By Scott Moritz
Recessions are supposed to be boom times for yard sales and flea markets, so what’s eating eBay
, the world’s largest bargain bazaar?
Ebay shares hit a new five-year low Thursday as yet another analyst weighed in on the nagging deterioration of the auction giant’s business. Morgan Stanley analyst David Joseph downgraded eBay to neutral, pointing out that there are some troubling trends contributing to the company’s drooping e-commerce market share.
With fears that the credit crisis could throw the economy into a tailspin, Wall Street has been in a bit of a selling mood of late. When analysts point to signs of strain at eBay, investors don’t seem inclined to wait and see.
Foremost among eBay’s challenges, Joseph writes, is buyers’ shifting preference in favor of easy shopping, and away from the auction format. People like features like free delivery, shopping various selections within categories, and conveniences like one-click checkout. As the go-between agent in a transaction, eBay has limited control over these features.
As the analyst notes: Ebay is at a disadvantage in its “ability to compete in buyer experience.”
Given the changing tastes among shoppers, it’s not too surprising that eBay’s market share has dropped to 17% from 19% in the past two years. It’s also not shocking that Amazon’s slice of the business has grown to 5.3% from 3.7% in the same period, according to Morgan Stanley.
Other competitors have edged in as well. Local online swap shop specialist Craiglists has its fans. And while far from a runaway success, net giant Google’s
Google Checkout purchasing system is an alternative to eBay’s PayPal service.
The weakening economy is having an impact on eBay also. Analysts point out that people are buying fewer items and at lower prices. So with less big ticket sales to add to the total tally, the overall average selling price is falling. And with the slowing sales volume in September, particularly in the U.S., eBay’s growth rate is “under pressure,” according to a Merrill Lynch report Tuesday.

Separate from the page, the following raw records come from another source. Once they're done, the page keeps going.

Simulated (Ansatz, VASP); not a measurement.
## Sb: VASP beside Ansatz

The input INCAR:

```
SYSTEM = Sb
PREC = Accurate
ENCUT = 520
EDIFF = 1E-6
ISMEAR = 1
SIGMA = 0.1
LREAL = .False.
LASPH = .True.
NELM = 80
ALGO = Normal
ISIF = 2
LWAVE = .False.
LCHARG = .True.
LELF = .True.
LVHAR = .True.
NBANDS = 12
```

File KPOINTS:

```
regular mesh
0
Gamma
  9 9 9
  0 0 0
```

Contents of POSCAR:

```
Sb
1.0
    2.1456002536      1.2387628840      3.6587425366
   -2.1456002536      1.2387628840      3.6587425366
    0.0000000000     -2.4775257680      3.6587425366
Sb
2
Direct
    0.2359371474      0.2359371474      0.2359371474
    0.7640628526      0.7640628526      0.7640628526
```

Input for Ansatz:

To be sure, eBay has a solid position globally as the marketplace where sellers of cheap goods meet hunters of good bargains. And as a company, eBay is an upstanding financial citizen, with zero debt, $3.7 billion cash in hand, and a cash flow generation rate of $3 billion annually.
But as we saw this week with Monday’s 9% drop in the Nasdaq, even solid favorites in tech like Google, Apple
and Research in Motion
get trampled when people stampede for the exits.
Worries about eBay’s slowing growth and shifting consumer preferences certainly don’t encourage the highest bids in a market prone to panic.